Ethan Nadelmann, founder and executive director of the Drug Policy Alliance, directly challenged Hale’s mission. “I personally regard the war on drugs as essentially a fundamental evil in our society and in global society,” he said. “I think that that policy, which evolved over the last 100 years or so around the world with the U.S. government as the principal proselytizer and enforcer of a global drug-prohibition regime, has generated immense harm, immense death and suffering and crime and organized crime and violence all around the world.”
Nadelmann pointed to the U.S. incarceration rate — the highest in the world — as evidence that drug prohibition has had a negative effect on society. “Ending marijuana prohibition would be a huge step forward in injecting a level of sanity into our drug-policy debates,” he said.

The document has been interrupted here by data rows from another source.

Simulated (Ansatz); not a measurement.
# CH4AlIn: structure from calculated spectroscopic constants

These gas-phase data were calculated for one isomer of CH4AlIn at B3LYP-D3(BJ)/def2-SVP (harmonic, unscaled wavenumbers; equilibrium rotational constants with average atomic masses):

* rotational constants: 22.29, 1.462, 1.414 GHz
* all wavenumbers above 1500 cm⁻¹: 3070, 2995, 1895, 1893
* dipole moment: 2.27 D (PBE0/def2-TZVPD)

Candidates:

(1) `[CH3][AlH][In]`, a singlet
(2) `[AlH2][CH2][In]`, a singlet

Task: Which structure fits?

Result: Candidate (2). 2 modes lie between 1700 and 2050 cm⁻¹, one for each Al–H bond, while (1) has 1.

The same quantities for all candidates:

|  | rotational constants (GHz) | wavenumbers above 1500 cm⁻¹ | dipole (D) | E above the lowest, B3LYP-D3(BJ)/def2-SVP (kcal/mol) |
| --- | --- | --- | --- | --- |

The third panelist, Mark Kleiman, professor of public policy and director of the Drug Policy Analysis Program at the UCLA School of Public Affairs, countered that cocaine and heroin are the biggest causes of crime and violence among illegal drugs, not marijuana. He also noted that alcohol should be included in the discussion, despite its current status as a legal intoxicant.
Kleiman listed three sets of problems related to drugs: drug abuse/ dependency, drug-related crime, and incarceration for drug offenses. He proposed a number of steps that he said would limit the damage caused by all three. The authorities need to break up known drug markets and enforce swift and predictable punishment for repeat/chronic users. “The general formula for reducing crime and incarceration,” Kleiman said, is “to apply the minimum effective dose of punishment.”
Nadelmann conceded that “there are innovations short of legalization that can help,” but maintained “prison and incarceration need to be the last resort, not the first.” Criminal sanctions, Nadelmann said, “are supposed to reflect a moral consensus,” like laws criminalizing rape, murder and theft. He cited polling data that show roughly 40 percent of Americans favor legalizing marijuana. When large segments of the population oppose a law, Nadelmann said, it delegitimizes government and the law.
The DEA’s Hale said that drug producers respond to demand. In the U.S., they have a big consumer base that offers the prospect of huge profits. Today’s traffickers smuggle marijuana, cocaine, heroin and methamphetamines, but 80 years ago it was liquor, he noted. Hale also explained the transition from an almost-exclusively Colombian network of transportation and distribution in the 1980s to the current situation in which Mexican traffickers control the business.
Kleiman concluded the discussion with a strategic view tempered by realism. The problem of illegal drugs entering the country should not be seen as fighting a war, he said, but rather as a kind of flood-control effort. “We have to ask,” he said, “What is the least-destructive channel through which that quantity of drugs could flow into the U.S.?”
The event was organized by the Baker Institute’s Drug Policy Program and the Latin American Initiative.